Central bank-issued digital currencies (CBDCs) are a lesser-known, but no less emerging concept among central banks across the world.

Many have expressed their plans to create digital versions of their national fiat currencies. One of the first CBDC's to appear on the world's stage was the People's Bank of China (PBoC).

The European Central Bank has also expressed an interest in the issuance of a digital Euro. Also, the Federal Reserve mentioned a thing or two about the Fedcoin. Lael Brainard, the governor of the US Federal Reserve, said the central bank is looking into the digital dollar CBDC.

A CBDC Quasi-System?

It can be said that a CBDC quasi system is already present amongst commercial banks through maintaining their apex bank accounts for the market operations to continue.

But this CBDC can wholly be considered a CBDC, just as the head of digitization at the Bank of Finland - Aleksi Grym - said in one of his recent blog posts. Within this post, he explained how China and other countries are mostly looking into issuing some kind of retail CBDC.

Central banks want to try and maintain accounts for micro-level clients like individuals and merchants. In doing so, they would dilute commercial banks.

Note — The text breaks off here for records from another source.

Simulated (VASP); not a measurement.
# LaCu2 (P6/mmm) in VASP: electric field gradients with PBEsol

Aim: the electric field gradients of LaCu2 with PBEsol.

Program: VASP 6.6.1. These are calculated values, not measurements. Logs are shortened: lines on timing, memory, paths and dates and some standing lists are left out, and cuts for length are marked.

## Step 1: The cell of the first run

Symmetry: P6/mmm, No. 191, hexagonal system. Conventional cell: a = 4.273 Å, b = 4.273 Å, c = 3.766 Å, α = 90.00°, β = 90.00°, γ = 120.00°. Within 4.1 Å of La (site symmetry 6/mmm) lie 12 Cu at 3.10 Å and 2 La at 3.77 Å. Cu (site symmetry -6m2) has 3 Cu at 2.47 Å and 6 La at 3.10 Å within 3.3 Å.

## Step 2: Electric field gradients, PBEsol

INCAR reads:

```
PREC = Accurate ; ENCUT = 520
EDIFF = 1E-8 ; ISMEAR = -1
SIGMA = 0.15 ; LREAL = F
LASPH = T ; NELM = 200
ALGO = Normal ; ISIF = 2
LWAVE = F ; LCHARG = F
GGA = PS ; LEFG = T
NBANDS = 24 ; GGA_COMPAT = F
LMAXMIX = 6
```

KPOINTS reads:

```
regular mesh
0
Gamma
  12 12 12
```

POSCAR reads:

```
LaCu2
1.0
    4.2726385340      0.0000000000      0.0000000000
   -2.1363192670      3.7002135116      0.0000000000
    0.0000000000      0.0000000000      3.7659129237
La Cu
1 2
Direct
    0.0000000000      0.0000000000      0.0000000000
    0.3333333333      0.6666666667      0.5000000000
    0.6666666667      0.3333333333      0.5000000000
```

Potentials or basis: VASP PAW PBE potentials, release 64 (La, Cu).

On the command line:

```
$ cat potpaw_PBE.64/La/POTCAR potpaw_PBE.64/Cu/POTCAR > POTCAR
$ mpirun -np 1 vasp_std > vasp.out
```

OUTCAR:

Retail CBDCs could work just like cash, being easily accepted nationally and easy to transfer, not to mention being useful in small denominations. Here’s how Grym explained the similarities between cash and a retail CBDC:

“CBDC could also replicate some of the practical aspects of cash transactions. Cash enables a high degree of privacy; you can pay someone in cash without anyone knowing about it and without the recipient knowing who you are.”

Retail CBDCs Would Provide Asset Safety

Retail CBDCs have the potential to offer what Alipay, PayPal or M-Pesa can’t: which is asset safety. They would offer better security because they wouldn’t provide the same liability as commercial banks and providers.

Policymakers from all over the world are looking into the nuances of CBDC's. Denis Beau, the deputy governor of the Bank of France mentioned how important it is to make the distinction between a retail and wholesale CBDC.

While the first would be made available to the public, the latter would be restricted only to financial institutions. The World Economic Forum recently published a toolkit that explains 4 forms of CBDCs, from wholesale and retail to DLT-based and hybrid.